Valuation Techniques
The following describes the valuation techniques used to measure the fair value of the assets and liabilities shown in the tables above. All investments that are valued using a net asset value per share can be redeemed quarterly with notice not to exceed 90 days.
Money Market Investments
PG&E Corporation and the Utility invest in money market funds that seek to maintain a stable net asset value. These funds invest in high quality, short-term, diversified money market instruments, such as U.S. Treasury bills, U.S. agency securities, certificates of deposit, and commercial paper with a maximum weighted average maturity of 60 days or less. PG&E Corporation’s and the Utility’s investments in these money market funds are valued using unadjusted prices for identical assets in an active market and are thus classified as Level 1. Money market funds are recorded as cash and cash equivalents in the Condensed Consolidated Balance Sheets.
Trust Assets
The assets held by the nuclear decommissioning trusts, the rabbi trusts related to the non-qualified deferred compensation plans, and the long-term disability trust are composed primarily of equity securities, debt securities, and life insurance policies. In general, investments held in the trusts are exposed to various risks, such as interest rate, credit, and market volatility risks.

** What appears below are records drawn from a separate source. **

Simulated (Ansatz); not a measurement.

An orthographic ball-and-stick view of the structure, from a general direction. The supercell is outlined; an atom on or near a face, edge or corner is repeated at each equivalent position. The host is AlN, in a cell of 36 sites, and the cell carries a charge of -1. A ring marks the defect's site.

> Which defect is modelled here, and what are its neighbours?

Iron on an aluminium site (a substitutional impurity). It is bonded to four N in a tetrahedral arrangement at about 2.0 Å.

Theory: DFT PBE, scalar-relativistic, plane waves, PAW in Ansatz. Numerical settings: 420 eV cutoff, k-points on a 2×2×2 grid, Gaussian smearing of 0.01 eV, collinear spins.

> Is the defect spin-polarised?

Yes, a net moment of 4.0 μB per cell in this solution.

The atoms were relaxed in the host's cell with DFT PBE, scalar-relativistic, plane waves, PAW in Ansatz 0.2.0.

Equity securities primarily include investments in common stock, which are valued based on unadjusted prices for identical securities in active markets and are classified as Level 1. Equity securities also include commingled funds, which are classified as Level 2, that are valued using a net asset value per share and are composed of equity securities traded publicly on exchanges across multiple industry sectors in the U.S. and other regions of the world. Price quotes for the assets held by these funds are readily observable and available.
Debt securities are primarily composed of U.S. government and agency securities, municipal securities, and other fixed-income securities, including corporate debt securities. U.S. government and agency securities primarily consist of U.S. Treasury securities that are classified as Level 1 because the fair value is determined by observable market prices in active markets. A market approach is generally used to estimate the fair value of debt securities classified as Level 2. Under a market approach, fair values are determined based on evaluated pricing data, such as broker quotes, for similar securities adjusted for observable differences. Significant inputs used in the valuation model generally include benchmark yield curves and issuer spreads. The external credit ratings, coupon rate, and maturity of each security are considered in the valuation model, as applicable.
Price Risk Management Instruments
Price risk management instruments include physical and financial derivative contracts, such as power purchase agreements, forwards, swaps, options, and CRRs that are traded either on an exchange or over-the-counter.
Power purchase agreements, forwards, and swaps are valued using a discounted cash flow model. Exchange-traded forwards and swaps that are valued using observable market forward prices for the underlying commodity are classified as Level 1. Over-the-counter forwards and swaps that are identical to exchange-traded forwards and swaps or are valued using forward prices from broker quotes that are corroborated with market data are classified as Level 2. Long-dated power purchase agreements that are valued using significant unobservable data are classified as Level 3. These Level 3 contracts are valued using either estimated basis adjustments from liquid trading points or techniques, including extrapolation from observable prices, when a contract term extends beyond a period for which market data is available.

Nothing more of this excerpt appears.